Case Study: Using the Lumio Magic to sell products through Influencers on Instagram

Dan Anisse
Mar 2, 2018 · 7 min read

One of the biggest questions behind Influencer marketing is Return on Investment (“ROI”). If I spend a certain amount of money on an Influencer, what do I get in return? How much should I expect in return? Irrespective of your campaign goal, you should be using data to increase the probabilities of you achieving that campaign goal. For this case study, we tested one of the most difficult objectives — sales. We sought out to determine what exact indicators increase the probabilities of an Influencer making sales. Why? To subsequently illustrate how, as a result, brands can achieve an increase in ROI.

To keep it simple we decided to sell cosmetics through beauty Influencers since make-up is easily purchasable online. We also owned an online store that focused specifically on makeup products that could be shipped globally.

In putting this case study into effect, we produced a list of 87 Influencers with the following criteria:

· They had visually appealing content

· An audience related to make-up

· An engagement rate over 5%

· A female audience of at least 70%

At the time, we were only able to use the standard method of selecting Influencers, since we had not yet created Lumio.

If the above criteria was satisfied, each Influencer was given a two-day window to generate sales using a unique URL created by us to place in their Instagram bio.


From the 87 Influencers only 5 were successful in actually driving sales! Unsurprisingly, we were left incredibly clueless as to what went horribly wrong. Why did Influencers with a good engagement rate, a high female following, who posted quality content, perform so poorly? This led us to wonder whether there was a better way to measure the ‘quality’ of an Influencer prior to a campaign? These questions inevitably proved to us that there was a need to design an algorithm that specifically analyses an Influencer’s following. It was this exact idea that subsequently formed the basis Lumio.
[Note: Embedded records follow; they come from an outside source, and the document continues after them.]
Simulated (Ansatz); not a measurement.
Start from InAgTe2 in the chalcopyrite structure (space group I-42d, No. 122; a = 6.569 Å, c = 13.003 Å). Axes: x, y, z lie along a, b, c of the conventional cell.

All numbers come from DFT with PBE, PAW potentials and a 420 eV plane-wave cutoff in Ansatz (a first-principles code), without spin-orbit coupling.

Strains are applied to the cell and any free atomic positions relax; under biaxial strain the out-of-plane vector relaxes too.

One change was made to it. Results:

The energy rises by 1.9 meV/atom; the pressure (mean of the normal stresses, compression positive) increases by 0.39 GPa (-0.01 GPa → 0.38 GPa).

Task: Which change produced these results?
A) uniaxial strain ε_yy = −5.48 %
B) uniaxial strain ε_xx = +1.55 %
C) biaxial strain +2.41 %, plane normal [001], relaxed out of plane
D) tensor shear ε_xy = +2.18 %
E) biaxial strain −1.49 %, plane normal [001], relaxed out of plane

As a result, we set out to precisely measure the ‘quality’ of an Influencer using our ‘Valuable Followers’ metric and the ‘Lumio Quality Score’. Armed with our new-found metrics, we decided to analyse results from our past campaigns with a new perspective, and we found the following:

· 81% of sales come from Loyal Fans, High Engaged and Engaged profile types.

This shows conclusively the importance of understanding an Influencer’s following before you work with them. Ideally, you want to work with Influencers who have a majority of their following from the above profiles.

· Sales only came from 5 out of the 87 Influencers with a Lumio score above 60

That’s right, only 5 out of the 87 Influencers made sales! This ends up being a success rate of only 5.7%. This, again, demonstrates the importance of using the Lumio Score to select the right Influencers.

“81% of the total sales came from Loyal fans, High Engaged and Engaged profile types”

· 18% of sales actually came from ‘Influencers’

By way of our data, we were able to reason that Influencers who had a following encompassing other Influencers was not necessarily a bad thing. What we can assume from this data is that Influencers potentially look at other Influencers for inspiration as to what they should promote on their feed themselves.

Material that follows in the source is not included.